The 451 Group's research also found that enterprises remain concerned about issues such as support, security and functionality, and were largely using open-source databases for non-mission critical applications. Adoption was driven largely by a desire to avoid paying for additional database licenses from proprietary vendors for new projects in specific application areas, such as development and testing environments.
In addition, migrating from a proprietary database to an open-source database remains a costly process for many enterprises.
Still, Matt Aslett, an analyst with the 451 Group, pointed out research from ChangeWave that shows 26 percent of U.S. software purchasers are planning to decrease their spending on database management systems in the next 90 days.
"That suggests a potential upturn for open source, although given the cost and complexity of database migration projects, it is more likely that enterprises will postpone spending on new projects and begin to look at potential alternatives, rather than shift their attention wholesale to open source," he said.

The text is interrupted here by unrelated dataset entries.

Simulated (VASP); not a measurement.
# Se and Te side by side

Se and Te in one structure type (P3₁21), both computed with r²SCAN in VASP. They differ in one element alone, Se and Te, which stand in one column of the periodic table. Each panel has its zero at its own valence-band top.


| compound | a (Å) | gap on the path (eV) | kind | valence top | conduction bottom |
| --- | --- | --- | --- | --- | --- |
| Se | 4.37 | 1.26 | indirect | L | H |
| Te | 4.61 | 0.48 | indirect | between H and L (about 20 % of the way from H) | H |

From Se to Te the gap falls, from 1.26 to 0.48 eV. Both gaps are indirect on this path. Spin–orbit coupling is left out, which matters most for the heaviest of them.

In the end, economic conditions are not enough to cause a significant swing in adoption, noted database industry analyst Peter O'Kelly. There are also factors such as developer training and salary expectations of experienced developers to consider.
"I imagine some organizations will revisit open-source alternatives as a means of potentially cutting costs, but I don't think it'll radically change the current picture," he said.
Editor's Note: This story was updated with comments from 451 Group analyst Matt Aslett.